But my favourite clip I’ve found of Adriana is a 1972 appearance on The Julie Andrews Hour when she sang a medley of Snow White songs with Julie during an hour-long salute to Walt Disney. She sings ‘I’m Wishing’ and ‘Someday My Prince Will Come’ just as well as she’d done in 1937. You can watch the performance here.

As Adriana said in Animator magazine: “I love being thought of as Snow White, even at my time of life! I’m so grateful. It’s much better to have been a part of one of the greatest films ever made than ten mediocre ones.”

In 1994, Adriana was the first voice actress to be named a Disney Legend; Mary Costa and Ilene Woods would follow suit within the next 10 years. She is also reported to have sued Walt Disney Studios for higher compensation for the role, but I can’t find anything on the lawsuit like I could with Ilene’s or Mary’s.
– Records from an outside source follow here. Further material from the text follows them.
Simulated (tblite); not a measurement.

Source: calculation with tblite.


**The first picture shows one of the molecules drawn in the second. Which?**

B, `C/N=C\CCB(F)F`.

Today, Snow White is voiced by Katherine Von Till, who has done so since 2011. In 2024, a live action version of Snow White will hit the big screen, with Rachel Zegler as the princess.


“I know that my voice will never die,” Adriana told the Los Angeles Times in 1995. She passed away on January 19, 1997 at the age of 80. Roy Disney paid tribute to her, recognizing the invaluable contribution she’d made back in 1937: “This is certainly the end of an era.”

As Adriana once said: “You will see it all your life and, no matter what happens, it will be preserved—even 2,000 years from now—and I know that my voice will live forever, and that makes me very happy!”